CarTography: Artist Matt Cusick Maps Out the Living History of America’s Highways
Dallas-based New Yorker uses paper maps for his collages
Rummage through your car's glove box, ignoring the piles of old receipts, the owner's manual, and maybe a long-forgotten Nirvana CD, and you'll notice there's something missing. Something that, seemingly overnight, vanished into history. With the swift development of in-car navigation and then Google in the palm of your hand, physical maps have faded into obsolescence. Artist Matthew Cusick, 47, is instead finding new avenues for exploration in their faded pages.
Born in New York City and now living in Dallas, Texas, Cusick's fascination with history manifests itself in dizzying collages of old cars and somehow-beautiful vistas of highway networks. Each one made up of numerous map scraps, sometimes of the same location from various points in time, Cusick's creations are like looking back at the ebbs and flows of the American road all in one gulp.
These road maps of the past first came about when Cusick saw a photo of the I-35/I-40 interchange in Dallas in the 1940s and then visited the location to find it completely transformed. That was the inspiration for "Course of Empire (Mixmaster 1)."

"There's an organic life to the way our landscape and infrastructure have evolved and shifted," Cusick says. "Once you can't trust a map, it's lost its function. It becomes useful instead as a relic, as a memory."
The vibrant, disparate colors of the various two-dimensional maps, occasionally enhanced with acrylic paint or walnut ink, cohere into a 3D world of decades past. A child of the 1970s and its budding recreational travel culture, Cusick uses clashing color as a loving reminder of the maps he used to find at gas stations all over the country.

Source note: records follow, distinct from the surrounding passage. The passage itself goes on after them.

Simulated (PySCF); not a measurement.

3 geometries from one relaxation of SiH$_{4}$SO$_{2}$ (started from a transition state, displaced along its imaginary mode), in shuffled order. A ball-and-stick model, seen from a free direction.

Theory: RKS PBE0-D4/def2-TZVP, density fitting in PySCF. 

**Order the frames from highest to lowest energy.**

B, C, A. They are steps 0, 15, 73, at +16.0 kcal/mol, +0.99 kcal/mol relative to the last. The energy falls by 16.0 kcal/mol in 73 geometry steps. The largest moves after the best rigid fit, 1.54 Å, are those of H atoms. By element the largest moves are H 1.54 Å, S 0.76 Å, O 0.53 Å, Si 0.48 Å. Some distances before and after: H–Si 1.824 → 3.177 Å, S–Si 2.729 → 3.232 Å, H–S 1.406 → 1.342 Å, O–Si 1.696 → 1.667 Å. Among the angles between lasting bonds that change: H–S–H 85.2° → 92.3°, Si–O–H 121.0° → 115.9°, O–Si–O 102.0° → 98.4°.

So where does a person get the thousands of maps needed to make such intricate collages? The first ones he used came from National Geographic issues discovered in his grandmother's attic when this project began in 2002. Now that many libraries have gone completely digital, donations from places such as the University of Texas have turned into treasure troves of material for Cusick, and there are now even declassified military maps to go along with the growing pile of maps sent by friends and fans.